3.    Representations and Warranties

Representations and Warranties of Party B and Party C

Dated as of the execution date of this Agreement and every transferring date, each of Party B and Party C hereby represents and warrants jointly and severally to Party A as follows:

(a) It has the power and ability to enter into and deliver this Agreement, and any equity interest transferring agreements (hereinafter referred to as “Transferring Agreement”) in which it is a party, for every single transfer of the Purchased Equity Interest according to this Agreement, and to perform its obligations under this Agreement and any Transferring Agreement by which it is bound at such time. Upon execution, this Agreement and the Transferring Agreements in which it is a party constitute a legal, valid and binding obligation of it and is enforceable against it in accordance with its terms;

(b) The execution, delivery of this Agreement and any Transferring Agreement and performance of the obligations under this Agreement and any Transferring Agreement do not: (i) violate any relevant laws and regulations of PRC; (ii) conflict with its Articles of Association or other organizational documents; (iii) breach any contract or instruments to which it is a party; (iv) violate any conditions required for the issuance of any consent or approval and maintaining the validity thereof; or (v) cause suspension, revocation of or imposition of additional condition on any consent or approval issued to it;

(c) The shares of Party C outstanding as of the date of this Agreement are duly authorized, validly issued, fully paid and nonassessable and are owned, of record or beneficially, by Party B thereof free and clear of all liens;


(d) Party C does not have any undischarged debt, with the exception of (i) debt incurred from its normal business; and (ii) debt having been disclosed to Party A and having obtained written consent from Party A;

(e) Party C abide by all applicable laws and regulations related to the mergers and acquisitions (share or assets); and

(f) No material litigation, arbitration or administrative procedure relating to the equity interest of, assets of Party C is pending or, to the best knowledge of the Shareholders, the Shareholders and the ISP Entities, threatened or likely to occur.

4.    Effective Date

This Agreement shall come into effect from the date of this Agreement and, terminate when, to the extent permitted by PRC laws, Party A acquire all equity interests in Party C held by Party B.
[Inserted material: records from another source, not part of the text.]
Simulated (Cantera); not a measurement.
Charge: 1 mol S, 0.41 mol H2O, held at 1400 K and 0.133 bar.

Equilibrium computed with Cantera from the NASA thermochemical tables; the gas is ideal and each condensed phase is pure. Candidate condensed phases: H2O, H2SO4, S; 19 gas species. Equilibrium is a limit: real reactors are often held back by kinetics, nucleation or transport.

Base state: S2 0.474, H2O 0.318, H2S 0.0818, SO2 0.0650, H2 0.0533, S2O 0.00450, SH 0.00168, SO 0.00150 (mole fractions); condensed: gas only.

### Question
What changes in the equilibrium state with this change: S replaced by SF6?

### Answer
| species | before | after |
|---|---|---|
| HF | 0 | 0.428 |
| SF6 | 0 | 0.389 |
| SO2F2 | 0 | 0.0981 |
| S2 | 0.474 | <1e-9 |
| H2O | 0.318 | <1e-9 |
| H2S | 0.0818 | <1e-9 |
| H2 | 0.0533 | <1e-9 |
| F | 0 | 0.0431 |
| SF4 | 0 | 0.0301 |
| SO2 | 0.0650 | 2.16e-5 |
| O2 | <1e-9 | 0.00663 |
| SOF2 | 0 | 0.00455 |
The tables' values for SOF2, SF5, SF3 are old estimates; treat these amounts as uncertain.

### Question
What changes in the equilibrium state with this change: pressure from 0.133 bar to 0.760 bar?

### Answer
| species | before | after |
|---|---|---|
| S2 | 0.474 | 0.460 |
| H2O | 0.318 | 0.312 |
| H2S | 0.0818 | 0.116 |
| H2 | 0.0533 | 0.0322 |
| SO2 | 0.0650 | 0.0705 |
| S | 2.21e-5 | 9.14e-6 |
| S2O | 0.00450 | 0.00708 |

5.    Governing Law and Dispute Resolution

5.1 Governing Law

This Agreement, the rights and obligations of the parties hereto, and any related claims or disputes, shall be governed by and construed in accordance with the PRC laws.

5.2 Dispute Resolution

Any dispute arising from, out of or in connection with this Agreement shall be settled through amicable negotiations between the parties. If the dispute cannot be settled through negotiations, the dispute shall, upon the request of either Party with notice to the other Party, be submitted to arbitration in Guangzhou, PRC, under the auspices of Guangzhou Arbitration Committee. The place of arbitration shall be in Guangzhou. The language of the arbitration shall be in Chinese. The arbitration award shall be final and binding on all parties.

6.    Taxes and Expenses

Each party shall, according to laws of PRC, bear any and all applicable taxes, costs and expenses for the preparation and execution of this Agreement and all Transferring Agreements, as well as those arising from or imposed on one party, to complete the transactions of this Agreement and all Transferring Agreements.

7.    Notices

All notices, requests, claims, demands and other communications hereunder shall be in writing and shall be given (and shall be deemed to have been duly received if so given) by hand delivery, telegram, telex, or telecopy, or facsimile transmission, or by mail (registered or certified mail, postage prepaid, return receipt requested) or by any courier service, providing proof of delivery. All communications hereunder shall be delivered to the respective parties at the following addresses or to such other address as the party to whom notice is given may have previously furnished to the other parties hereto in writing in the manner set forth above:

 

Party A:    EHang Intelligent Equipment (Guangzhou) Co., Ltd.
Communication Address:    5th floor, Building C, Yixiang Technology Park, No.72 Nanxiang Second Road, Luogang District, Guangzhou, PRC
Telephone:    ******
Contract person    Huazhi Hu
Party B:   
Huazhi Hu   
Address:    No. 1 Che Cheng Avenue, Xiangcheng District, Xiangfan City, Hubei Province, PRC
Yifang Xiong   
Address    No. 15, Building 9, No. 36 East Youyi Road, Beilin District, Xi’an City, PRC


Party C:    Guangzhou EHang Intelligent Technology Co., Ltd.
Communication Address:    Room 402 (only for office use), 4th floor, Auxiliary Building No. 11, Aoti Road, Tianhe District, Guangzhou, PRC

8.    Confidentiality

The parties admit and confirm any oral or written materials exchanged by the parties relating to this Agreement are confidential. The parties shall strictly maintain the confidentiality of all such materials. Without written approval by the disclosing party, the receiving party may not disclose to any third party any confidential materials, except any information: (a) is or becomes available to the public, other than as a result of a disclosure by the receiving party in breach of this Agreement; (b) needed to be disclosed subject to applicable ordinances; or (c) necessarily disclosed to the receiving party’s legal or financial consultant relating the contemplated transaction, provided the legal or financial consultant shall have similar confidentiality obligation as set forth in this Section. The breach of the confidentiality obligation by any staff or the institutions retained by the receiving party shall be deemed as the breach of such obligation by such receiving party. This Section shall survive the termination of this Agreement.

9.    Further Assurances

The parties to the Agreement agree to promptly execute documents and to take actions reasonably necessary for the realization of the purpose of this Agreement.

10.    Miscellaneous

10.1 Amendment, Modification and Supplement

Any amendments, modification, supplements, additions or changes of the Agreement shall be in writing and come into effect upon being executed and sealed by the parties hereto.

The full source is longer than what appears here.